After a hellish, day-long firefight on Saturday, the Thomas Fire calmed down overnight, with the smoke clearing overhead in places and the stars coming out very early Sunday morning.
Winds were just low enough for one night-flying helicopter to make water drops onto Montecito hot spots until about 12:30 a.m. It was being fed water from pump trucks at Viola Fields in Carpinteria, reported Alys Martinez of KEYT — which broadcast all night without commercials, as it had the weekend before.
The evacuation maps have not changed as of 8:30 a.m.
Incident commanders added 1,500 acres to the total burned the day before, a sum of 269,000 acres with any structure damage being assessed after the sun rose. All told, on Saturday there were 34 helicopters working the Thomas Fire, which stretches from the Ventura County city of Fillmore, back to Ojai’s Sespe, and roughly east of Gibraltar Road in Santa Barbara’s front country. The finger of fire closest to Montecito touches the Tea Fire outline near Mountain Drive and goes up to East Camino Cielo Road. As of last count, 8,529 firefighters are engaged in the battle, and the total cost has risen to $116 million.

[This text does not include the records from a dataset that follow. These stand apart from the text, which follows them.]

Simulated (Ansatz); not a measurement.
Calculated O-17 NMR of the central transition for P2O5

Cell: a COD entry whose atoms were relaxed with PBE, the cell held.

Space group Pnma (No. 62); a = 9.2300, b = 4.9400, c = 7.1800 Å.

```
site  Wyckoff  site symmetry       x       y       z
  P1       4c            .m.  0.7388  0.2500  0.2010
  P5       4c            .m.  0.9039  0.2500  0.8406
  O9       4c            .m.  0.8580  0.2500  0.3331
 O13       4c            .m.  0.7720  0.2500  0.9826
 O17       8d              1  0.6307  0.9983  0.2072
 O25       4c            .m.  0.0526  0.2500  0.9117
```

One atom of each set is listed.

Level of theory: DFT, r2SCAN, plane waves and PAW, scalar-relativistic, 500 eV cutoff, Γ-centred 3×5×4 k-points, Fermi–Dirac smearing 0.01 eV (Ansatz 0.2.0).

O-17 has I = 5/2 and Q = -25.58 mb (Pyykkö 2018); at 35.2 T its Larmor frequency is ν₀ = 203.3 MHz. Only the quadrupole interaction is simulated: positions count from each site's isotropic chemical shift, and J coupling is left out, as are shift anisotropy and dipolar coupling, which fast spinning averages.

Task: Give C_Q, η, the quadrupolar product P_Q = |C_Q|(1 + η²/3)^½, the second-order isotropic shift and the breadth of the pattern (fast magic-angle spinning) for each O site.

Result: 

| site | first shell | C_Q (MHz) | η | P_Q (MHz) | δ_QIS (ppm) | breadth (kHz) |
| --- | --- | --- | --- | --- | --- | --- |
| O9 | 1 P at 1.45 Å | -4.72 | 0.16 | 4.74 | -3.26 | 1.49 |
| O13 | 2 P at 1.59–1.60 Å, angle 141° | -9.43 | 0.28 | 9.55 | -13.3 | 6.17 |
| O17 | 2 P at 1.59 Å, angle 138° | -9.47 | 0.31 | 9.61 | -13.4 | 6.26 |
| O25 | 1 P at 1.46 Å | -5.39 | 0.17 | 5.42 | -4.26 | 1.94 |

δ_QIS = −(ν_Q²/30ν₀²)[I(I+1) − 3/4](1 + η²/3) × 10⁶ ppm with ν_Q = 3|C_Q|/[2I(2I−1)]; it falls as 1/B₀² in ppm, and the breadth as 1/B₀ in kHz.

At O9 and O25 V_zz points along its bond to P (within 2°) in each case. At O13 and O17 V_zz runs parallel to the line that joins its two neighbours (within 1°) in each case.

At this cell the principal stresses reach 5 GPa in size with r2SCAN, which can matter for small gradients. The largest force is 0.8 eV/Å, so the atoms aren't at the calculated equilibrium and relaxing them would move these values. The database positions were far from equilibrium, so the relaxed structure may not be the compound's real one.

About 100 fire engine crews were stationed to defend homes throughout Montecito overnight, with a couple dozen commanding officers. A lookout post and more engine crews dotted the east side of Mission Canyon in case winds threw the Thomas Fire over the ridge from the Rattlesnake drainage. Winds maxed out at 36 mph around 8:30 p.m., according to the Santa Barbara Botanic Garden weather station, then dropped into steady breezes that stayed in the teens. The weather station on Montecito Peak has stopped sending a signal, said Eric Boldt of the National Weather Service, apparently burned out by the fire flare-up on Saturday morning, its last report showing a 62 mph gust.
This map outlines the areas under evacuation as of 12:00 p.m. on Tuesday, December 19. Orange areas are under a mandatory evacuation order, while voluntary evacuation areas are in yellow. Click on the brackets in the top-right corner of the map to enlarge it.
The helicopters were back on the job by daybreak, shuttling retardant and water drops across the front country. The engine crews are on 24-hour shifts, said incident spokesperson Rick Crawford, who is a captain with a Los Angeles fire agency, and remain in driveways and along roads.